Make-to-order inventory means that instead of stocking products, a company will begin production on an item once a manufacturing order is received. This technique aims to maximize storage space to avoid ending up with dead stock. This allows for greater personalization. Although, a downside is that a spike in demand could strain your business while trying to fulfill orders.

Assemble-to-order (ATO)

Assemble-to-order means the components to make the final finished product are stocked and ready for assembly when a sales order is received. This means the products might have some customizability, but not to the same extent as make-to-order.

Once you’ve figured out the ideal inventory management method, you will need good manufacturing inventory software that provides you with real-time visibility, freeing up your resources to stay focused on manufacturing your products.

For now, we’re going to investigate the inner workings of a manufacturing business, seeing how they operate and highlighting any areas that will be useful for you.

The narrative of a manufacturer

smart-manufacturing-for-modern-manufacturers

Now that you have a better understanding of the industry and may feel more confident to pursue your fantasy of becoming a manufacturer, where should you start? Or perhaps you’ve already started, but something doesn’t appear to be working, and you just can’t figure out where the issue hides.

In this section, we’ll explain what a manufacturer must do, consider, and, more importantly, how to prepare if they wish to survive in this highly-competitive industry. We’ll also try to achieve this in a logical order, from the very beginning (your idea) to selling your goods.

Prototyping

You have your idea, and even though you’d love to instantly invest everything you have to get this out into the public sphere, you simply can’t.

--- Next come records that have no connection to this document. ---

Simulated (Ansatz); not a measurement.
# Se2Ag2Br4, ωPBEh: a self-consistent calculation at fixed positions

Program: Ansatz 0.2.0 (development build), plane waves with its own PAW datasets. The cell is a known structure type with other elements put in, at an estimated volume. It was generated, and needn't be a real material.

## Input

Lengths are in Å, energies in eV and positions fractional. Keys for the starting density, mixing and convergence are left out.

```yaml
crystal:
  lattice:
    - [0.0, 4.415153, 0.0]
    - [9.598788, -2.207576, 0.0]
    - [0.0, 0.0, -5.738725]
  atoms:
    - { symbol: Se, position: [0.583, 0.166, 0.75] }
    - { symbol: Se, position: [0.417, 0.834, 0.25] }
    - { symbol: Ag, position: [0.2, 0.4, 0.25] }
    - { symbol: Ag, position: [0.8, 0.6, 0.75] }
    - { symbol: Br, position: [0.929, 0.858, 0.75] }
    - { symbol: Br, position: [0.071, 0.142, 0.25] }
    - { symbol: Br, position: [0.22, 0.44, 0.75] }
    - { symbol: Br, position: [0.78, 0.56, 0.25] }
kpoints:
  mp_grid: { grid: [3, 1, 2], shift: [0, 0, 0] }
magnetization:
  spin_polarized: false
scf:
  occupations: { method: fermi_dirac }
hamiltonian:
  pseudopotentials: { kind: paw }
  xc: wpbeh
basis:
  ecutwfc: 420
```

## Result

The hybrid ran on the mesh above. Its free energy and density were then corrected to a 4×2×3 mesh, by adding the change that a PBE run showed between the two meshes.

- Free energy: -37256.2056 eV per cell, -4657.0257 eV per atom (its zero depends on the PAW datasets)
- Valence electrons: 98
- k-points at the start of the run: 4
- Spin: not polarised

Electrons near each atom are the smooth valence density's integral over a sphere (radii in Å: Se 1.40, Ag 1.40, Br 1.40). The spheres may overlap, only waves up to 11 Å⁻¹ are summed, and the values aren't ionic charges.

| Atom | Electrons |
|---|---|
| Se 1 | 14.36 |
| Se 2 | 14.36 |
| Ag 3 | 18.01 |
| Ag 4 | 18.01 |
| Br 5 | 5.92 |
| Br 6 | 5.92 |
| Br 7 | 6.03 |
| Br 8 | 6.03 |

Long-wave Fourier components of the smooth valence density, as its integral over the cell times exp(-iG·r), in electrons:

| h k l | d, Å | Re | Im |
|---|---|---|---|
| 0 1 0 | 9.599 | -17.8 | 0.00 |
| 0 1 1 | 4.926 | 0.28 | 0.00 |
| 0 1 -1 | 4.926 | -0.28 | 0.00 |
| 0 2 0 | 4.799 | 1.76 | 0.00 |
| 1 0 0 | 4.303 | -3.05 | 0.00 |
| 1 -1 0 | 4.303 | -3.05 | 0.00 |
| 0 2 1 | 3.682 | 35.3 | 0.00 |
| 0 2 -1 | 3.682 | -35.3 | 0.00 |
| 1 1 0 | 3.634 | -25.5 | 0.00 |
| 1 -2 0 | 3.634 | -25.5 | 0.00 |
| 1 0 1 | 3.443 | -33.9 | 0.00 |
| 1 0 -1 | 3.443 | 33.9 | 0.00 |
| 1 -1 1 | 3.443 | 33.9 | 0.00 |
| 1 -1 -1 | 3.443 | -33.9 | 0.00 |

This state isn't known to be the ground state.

Maybe it’d be a good idea to attend showrooms and conventions to see if anyone is manufacturing a similar product to you. It might be that you could need to contract a manufacturer, and this would be a good place to look if you’re unable to create a prototype yourself. Either way, as soon as you have the prototype, test, improve, test, improve, test, improve. Don’t forget to receive invaluable feedback from others.

If you’re onto a revolutionary invention, it might also be worth looking into securing a patent on your design.

Bill of materials

Once you have perfected your prototype and have a final product, you’ll be left with a bill of materials (BOM) which is essential for your manufacturing processes. A BOM is a list of raw materials, sub-assemblies, intermediate assemblies, sub-components, parts, and quantities needed to create your product. Depending on your products construction requirements, you’ll be using one of three types of BOMs:

  • Modular BOMs — Used for products that require completion through sub-assemblies
  • Configurable BOMs — Used in manufacturing industries that have multiple options with customizable goods
  • Multilevel BOMs Contain lists of the components, assemblies, and parts required to make a product. Sometimes referred to as a top-down method as the relation between the finished product and its parts is highlighted

The BOM, just like the prototype, can also go through reiterations as you perfect the process of manufacturing your product.

Routing manufacturing

So you’ve finished your bill of materials. If your items are customizable and have tons of different variations, you’ve probably realized that it will be complicated to manufacture these products since they will be traveling all over the shop floor.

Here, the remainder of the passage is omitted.